The crux of the allegations against the individual defendants (Betzig and Moerner) rests
on the assertion that they had a duty to represent and/or disclose that they utilized Plaintiff’s
work product in the development of super-resolution fluorescence microscopy – which
ultimately enabled them to receive the Nobel Prize. Rather, Plaintiff alleges Betzig and Moerner
falsely represented to the Nobel Prize Committee that no one else’s work product was utilized in
developing their research and specifically suppressed that Plaintiff’s work product was utilized.
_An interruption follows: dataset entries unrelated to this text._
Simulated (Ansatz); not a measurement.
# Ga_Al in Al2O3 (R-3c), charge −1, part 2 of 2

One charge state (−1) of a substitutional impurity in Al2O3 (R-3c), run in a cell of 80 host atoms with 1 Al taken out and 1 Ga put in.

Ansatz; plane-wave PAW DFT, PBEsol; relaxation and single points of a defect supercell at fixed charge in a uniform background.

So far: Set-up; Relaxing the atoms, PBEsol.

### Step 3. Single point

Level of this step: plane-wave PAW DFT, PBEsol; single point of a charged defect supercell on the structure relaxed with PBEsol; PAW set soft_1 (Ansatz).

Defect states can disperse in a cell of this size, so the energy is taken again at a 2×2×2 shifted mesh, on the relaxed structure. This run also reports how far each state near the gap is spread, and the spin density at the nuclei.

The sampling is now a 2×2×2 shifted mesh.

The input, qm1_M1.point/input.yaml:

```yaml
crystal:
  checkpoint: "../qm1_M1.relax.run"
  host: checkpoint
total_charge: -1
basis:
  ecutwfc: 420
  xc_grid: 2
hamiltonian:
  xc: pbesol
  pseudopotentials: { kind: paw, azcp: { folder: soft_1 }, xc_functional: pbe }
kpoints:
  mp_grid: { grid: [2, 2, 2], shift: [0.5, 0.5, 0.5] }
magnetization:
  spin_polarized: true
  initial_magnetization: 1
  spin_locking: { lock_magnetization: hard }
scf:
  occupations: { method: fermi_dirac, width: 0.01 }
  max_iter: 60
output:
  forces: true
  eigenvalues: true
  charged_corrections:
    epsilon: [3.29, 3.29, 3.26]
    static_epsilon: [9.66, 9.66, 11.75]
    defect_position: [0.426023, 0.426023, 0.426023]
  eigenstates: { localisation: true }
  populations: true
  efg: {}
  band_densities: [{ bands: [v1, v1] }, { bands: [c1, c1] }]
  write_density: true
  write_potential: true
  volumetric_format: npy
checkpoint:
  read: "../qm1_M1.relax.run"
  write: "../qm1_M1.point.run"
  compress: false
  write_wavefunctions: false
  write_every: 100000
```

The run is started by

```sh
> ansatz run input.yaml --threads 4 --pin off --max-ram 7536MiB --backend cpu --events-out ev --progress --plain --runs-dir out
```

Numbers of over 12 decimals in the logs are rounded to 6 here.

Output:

Id. at ¶¶ 14-18 (Count 1 – Fraud and Suppression). Moreover, Betzig and Moerner had a duty to
reveal they utilized Thakur’s work product and breached that duty by concealing their use of the
Id. at ¶¶ 19-22 (Count 2 – Negligence).
Finally, Betzig and Moerner wantonly,
recklessly, knowingly, and purposefully misappropriate Plaintiff’s work product. Id. at ¶¶ 23-25
(Count 3 – Wantonness).
The allegations against the corporate defendants (Stanford and HHMI) stem from their
employment and supervision of the individual defendants. Specifically, HHMI and Stanford
negligently and/or wantonly failed to properly train, supervise, and/or monitor Betzig and
Moerner. Id. at ¶¶ 26-29 (Count 4 – Negligent and/or Wanton Training, Supervision and
Monitoring). As a result, they inequitably benefitted from the individual defendants’ actions. Id.
at ¶¶ 30-34.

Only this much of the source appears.